Why cutting women’s services is a false economy

By Annie O’Halloran (aka Pix, to those who view our posts on Facebook)

PLEASE SHARE! Austerity is hitting hardest for women in the UK, people with disabilities, unemployed people, and many other groups.

[content note: sexual assault; domestic violence]

Sure Start centres
Sure Start provide free drop in centres for parents, offering drop-in sessions, access to health visitors and GPs. They provide support groups for parents with learning disabilities, such as conditions on the autistic spectrum, and early intervention via parenting classes for all families. Where children are at risk of being taken into care by Social Services, parents are highly encouraged to take these free classes. It costs the UK taxpayer £2,500 a week to keep one child in the care of social services. On average it costs £7,150 a week to keep one of the 3,500 Sure Start centres open. Without measuring the costs of other benefits, if a Sure Start centre can keep 3 children out of Social Services’ care, they save the taxpayer money. They are an invaluable resource to mothers who have just had a baby, helping them to socialise and lessening the feelings of isolation that can come with being home alone with a new baby. As they are free to all regardless of income level, they help form a sense of social cohesion and community. The intent of these centres when they were set up was to lessen the gap between children from lower income families and their financially better off peers in terms of early performance in the education system. (sources: http://www.fassit.co.uk, http://www.guardian.co.uk/uk/2009/apr/24/budget-cuts-surgical-strikes)

Rape crisis centres
Rape crisis centres provide services to people who have experienced sexual assault and rape. A well documented potential consequence of sexual assault is post traumatic stress disorder (PTSD), as well as mental illness and drug and alcohol abuse. If a service user of a rape crisis centre decides to go to the police, they are often there as support for court cases and other aspects of the criminal justice system. It is estimated that dealing with the fallout of domestic violence and abuse costs the UK Economy £23 billion. In 2006, the Home Office estimated the cost of sexual abuse and assaults to be four times that amount. Rapes and sexual assaults are heavily under-reported as crimes, and the most common perpetrators are people known to the victims. (source for economic figures: http://www.amnesty.org.uk/uploads/documents/doc_16688.pdf)

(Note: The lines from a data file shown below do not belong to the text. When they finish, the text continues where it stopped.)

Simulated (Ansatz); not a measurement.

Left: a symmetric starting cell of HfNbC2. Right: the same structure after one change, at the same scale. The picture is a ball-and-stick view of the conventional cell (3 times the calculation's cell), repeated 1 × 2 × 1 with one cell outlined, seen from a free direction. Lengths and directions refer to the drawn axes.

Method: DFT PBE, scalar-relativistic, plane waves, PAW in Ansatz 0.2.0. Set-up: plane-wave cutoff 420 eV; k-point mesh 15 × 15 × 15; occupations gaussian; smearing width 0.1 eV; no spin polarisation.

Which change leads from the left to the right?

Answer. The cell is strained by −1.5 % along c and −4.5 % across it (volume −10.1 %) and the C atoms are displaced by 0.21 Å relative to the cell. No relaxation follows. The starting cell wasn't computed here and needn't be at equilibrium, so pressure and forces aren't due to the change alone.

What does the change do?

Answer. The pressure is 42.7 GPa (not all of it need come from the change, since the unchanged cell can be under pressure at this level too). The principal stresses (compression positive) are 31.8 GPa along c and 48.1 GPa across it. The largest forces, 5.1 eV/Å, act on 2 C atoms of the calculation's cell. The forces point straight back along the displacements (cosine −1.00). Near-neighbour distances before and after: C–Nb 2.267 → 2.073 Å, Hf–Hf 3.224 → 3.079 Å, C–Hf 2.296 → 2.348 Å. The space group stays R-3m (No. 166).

Domestic abuse/violence services
These services provide safe escape routes, advice, and support in prosecuting offenders for women and children escaping violent and abusive relationships. Refuge, the biggest charity organisation dealing with this, along with the Home Office stated that in England and Wales two women a week are killed by partners or ex-partners. As stated above, it is estimated that domestic abuse and its effects cost the England and Wales economy £26 billion a year. Women’s Aid estimate that for every £1 spent, £8 is saved, in that there are fewer burdens on the NHS, local services and the benefits system. Domestic abuse and violence has increased 17% since the onset of the recession, yet funding for services has been slashed. Refuge states that 50% of women will experience domestic violence or abuse, sexual assault or stalking in their lifetimes. (sources: http://refuge.org.uk/get-help-now/what-is-domestic-violence/domestic-violence-the-facts, http://www.huffingtonpost.co.uk/2012/10/31/domestic-violence-rape-crisis-cuts_n_2049137.html)

The cuts to these particular services are a false economy, in financial terms when it comes to the economy. In a long term social sense, they are absolutely invaluable! Austerity isn’t working, and will cost lives and emotional and physical suffering.